August 21, 2012
‘Jersey Shore Shark Attack’ (2012) and SyFy as Troma
When we got back from the Al Quds rally, I vegged out by watching Jersey Shore Shark Attack (2012).
I thought it would be fun to watch the ginos I grew up with getting their legs bitten off, but annoyingly, the wops save the day.
Still, it had its moments. (They lure the sharks into a cove by throwing sportsbars in the water.)
And I thought, “This has got to be by the same people who made that Danny Bonaduce Bigfoot movie.”
I was right, and it looks like I’m really late to this party:
UPDATE: thanks to the reader who sent this in (NSFW)…
SyFy was behind both, along with the also-similar-looking/feeling Dinocroc vs Supergator, Megapython vs Gateroid -- but not, I was amazed to learn, MegaShark vs Giant Octopus OR Mega Shark vs. Crocosaurus, which are from a totally different bunch of people. Could’ve fooled me.

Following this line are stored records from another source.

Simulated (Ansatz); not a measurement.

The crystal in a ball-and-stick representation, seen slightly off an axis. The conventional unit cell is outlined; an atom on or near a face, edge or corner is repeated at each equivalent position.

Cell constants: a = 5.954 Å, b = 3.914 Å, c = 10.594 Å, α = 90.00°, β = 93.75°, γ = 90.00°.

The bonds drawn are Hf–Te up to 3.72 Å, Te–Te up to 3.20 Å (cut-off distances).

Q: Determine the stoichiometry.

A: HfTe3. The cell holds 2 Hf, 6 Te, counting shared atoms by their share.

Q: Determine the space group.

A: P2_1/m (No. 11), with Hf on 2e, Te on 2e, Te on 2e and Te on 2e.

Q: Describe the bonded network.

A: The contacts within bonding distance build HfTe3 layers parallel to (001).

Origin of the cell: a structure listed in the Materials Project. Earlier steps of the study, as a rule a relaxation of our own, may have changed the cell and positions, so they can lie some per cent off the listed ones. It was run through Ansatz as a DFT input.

I’m too lazy to do all the cross referencing using IMDB but surely lots of the same people are involved in all these latter day B-movies, even though the production companies and distributors are different.
Anyway, that got me thinking about Troma and how much I hate them.
People used to say to me, “Kathy, if you like bad movies, you need to rent Surf Nazis Must Die” or some other Troma movie. I did, and these people are wrong.
From what I can make out Lloyd Kaufman and company intentionally set out to make bad movies.
They think this is what people like Ed Wood or Roger Corman or Russ Meyer did.
Those far superior set out to make really cheap movies really fast, but they did not try to make them horrible.
Ed Wood was trying to say something. Probably something stupid, but still. Frankly, I don’t see the difference between this:
And this allegedly deep and profound art film all the cool kids were raving about in 1982, except the Philip Glass score makes it hip:
You don’t hire talents like Jack Nicholson, Peter Bogdonovich and Martin Scorsese if you intentionally want to make a bad movie.
They think they can make the equivalent of Little Shop of Horrors by coming up with a funny, gimmicky title, skipping over the actual creativity, hard work and business smarts of your Corman or Meyer, then somehow still magically produce stuff on a par with their B-films.
The results speak for themselves.
Troma hasn’t made an OK film since Chopper Chicks in Zombie Town. Most of their stuff is unwatchable drek and, frankly, Kaufman seems like a creep.
SyFy (and its imitators) are pulling off what Troma’s being trying and failing to do for decades, and SyFy’s budgets are not big.
But it isn’t all about money, its about attitude.
When you begin with a cynical approach and try to cut corners on any recipe, the results speak for themselves.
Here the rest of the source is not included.